A survey of American Economic Association members, examined by Daniel Klein and Charlotta Stern
, finds that most economists support safety regulations, gun control, redistribution, public schooling, and anti-discrimination laws. Another survey, reported in the Southern Economic Journal
, reveals that "71 percent of American economists believe the distribution of income in the US should be more equal, and 81 percent feel that the redistribution of income is a legitimate role for government. Support for these positions is even stronger among economists with academic affiliations, and stronger still among economists with elite academic affiliations."
Why do so many university professors — and intellectuals more generally — favor socialism and interventionism? F. A. Hayek offered a partial explanation in his 1949 essay "The Intellectuals and Socialism."
Hayek asked why "the more active, intelligent and original men among [American] intellectuals … most frequently incline toward socialism." His answer is based on the opportunities available to people of varying talents.

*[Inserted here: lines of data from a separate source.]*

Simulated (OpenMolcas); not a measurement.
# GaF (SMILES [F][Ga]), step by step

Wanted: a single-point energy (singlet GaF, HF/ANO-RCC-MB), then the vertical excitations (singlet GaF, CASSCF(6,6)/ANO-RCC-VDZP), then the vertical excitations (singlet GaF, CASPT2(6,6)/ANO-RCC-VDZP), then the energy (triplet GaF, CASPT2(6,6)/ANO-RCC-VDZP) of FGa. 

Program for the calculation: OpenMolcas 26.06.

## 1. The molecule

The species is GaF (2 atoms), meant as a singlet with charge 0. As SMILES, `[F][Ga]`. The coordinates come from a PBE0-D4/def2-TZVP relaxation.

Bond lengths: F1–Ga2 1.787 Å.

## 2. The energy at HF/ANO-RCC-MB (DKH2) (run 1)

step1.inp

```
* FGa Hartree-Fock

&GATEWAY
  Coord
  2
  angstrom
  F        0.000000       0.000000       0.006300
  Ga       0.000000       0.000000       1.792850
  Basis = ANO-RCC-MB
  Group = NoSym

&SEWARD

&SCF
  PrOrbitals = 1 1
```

Academics tend to be highly intelligent people. Given their leftward leanings, one might be tempted to infer from this that more intelligent people tend to favor socialism. However, this conclusion suffers from what empirical researchers call "sample selection bias." Intelligent people hold a variety of views. Some are lovers of liberty, defenders of property, and supporters of the "natural order" — i.e., defenders of the market. Others are reformers, wanting to remake the world according to their own visions of the ideal society.